Time for a Naked Gun reboot?

Jerry Zucker thinks so

The Naked Gun films could be revived … but without Leslie Nielsen as bumbling cop Lieutenant Frank Drebin.

That's the view of series' creator Jerry Zucker, who said the ‘international brand’ was not wholly dependent on the deadpan star, who died in 2010, and ready for a reprise.

Promoting his latest movie Scary Movie 5, the writer-director said: 'You could do another Naked Gun, with a reboot. Like Star Trek'.

And as for replacing the man that the late critic Roger Ebert called 'the Olivier of spoofs', Zucker added: ‘There are people who can do that and they're not famous. You wouldn't know who they were. But I know actors who can do it. Again, I think Paramount has an international brand in Naked Gun and I think there's something you can do.'

The director clarified that he was more personally inclined to revive the spirit of Drebin, rather than the series itself.

'There's room for a Naked Gun style,’ he told Hollywood.com. ‘A bumbling guy in a position where he's respected. Leslie Nielsen played Lieutenant Frank Drebin and nobody seemed to have a clue that he's an idiot. I want to do the character, but not the specific [job]. Not Naked Gun' he said.

Zucker – along with his brother David and Jim Abrahams – defined the modern spoof genre with the 1980 disaster movie parody Airplane!, which co-starred Nielsen in his breakthrough role as the deadly serious Dr Barry Rumack, advising a stewardess to not call him Shirley. The Canadian actor had previously enjoyed a lengthy career as a dramatic and romantic lead.

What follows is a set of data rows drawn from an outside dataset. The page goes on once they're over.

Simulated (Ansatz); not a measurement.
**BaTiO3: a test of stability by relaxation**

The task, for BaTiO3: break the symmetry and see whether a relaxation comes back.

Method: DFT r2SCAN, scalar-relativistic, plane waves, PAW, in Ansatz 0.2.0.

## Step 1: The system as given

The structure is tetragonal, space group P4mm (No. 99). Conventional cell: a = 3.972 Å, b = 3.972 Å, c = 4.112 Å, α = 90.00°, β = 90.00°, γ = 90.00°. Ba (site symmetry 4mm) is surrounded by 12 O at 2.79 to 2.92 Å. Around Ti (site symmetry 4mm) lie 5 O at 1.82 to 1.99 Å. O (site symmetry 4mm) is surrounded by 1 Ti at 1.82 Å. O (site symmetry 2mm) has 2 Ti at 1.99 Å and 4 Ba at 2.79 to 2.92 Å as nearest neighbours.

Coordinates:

The last in the Naked Gun trilogy was released in 1994. At the time of Nielsen’s death it was reported that Paramount had planned a direct-to-DVD Naked Gun 4 without the star, who was considered too expensive for such a limited release. But after learning that the star was not involved, the writers dropped out and the project shelved.

Two of Nielsen’s final movies before he died from complications brought on by pneumonia were Scary Movie 3 and Scary Movie 4, directed by David Zucker, in which he played a paranoid, out-of-control US President.

In a tribute delivered after Nielsen passed away, the older Zucker brother described his 'good-natured debate' with the actor 'about who the hell was luckier to have met the other, Leslie Nielsen or the Zucker-Abrahams-Zucker team'.

He revealed 'how he 'always tried to find a place for him in whatever movie I was doing. And he was always delighted to accept. And when each movie came out, he always turned out to be the funniest thing in it. A director couldn’t ask for a better track record.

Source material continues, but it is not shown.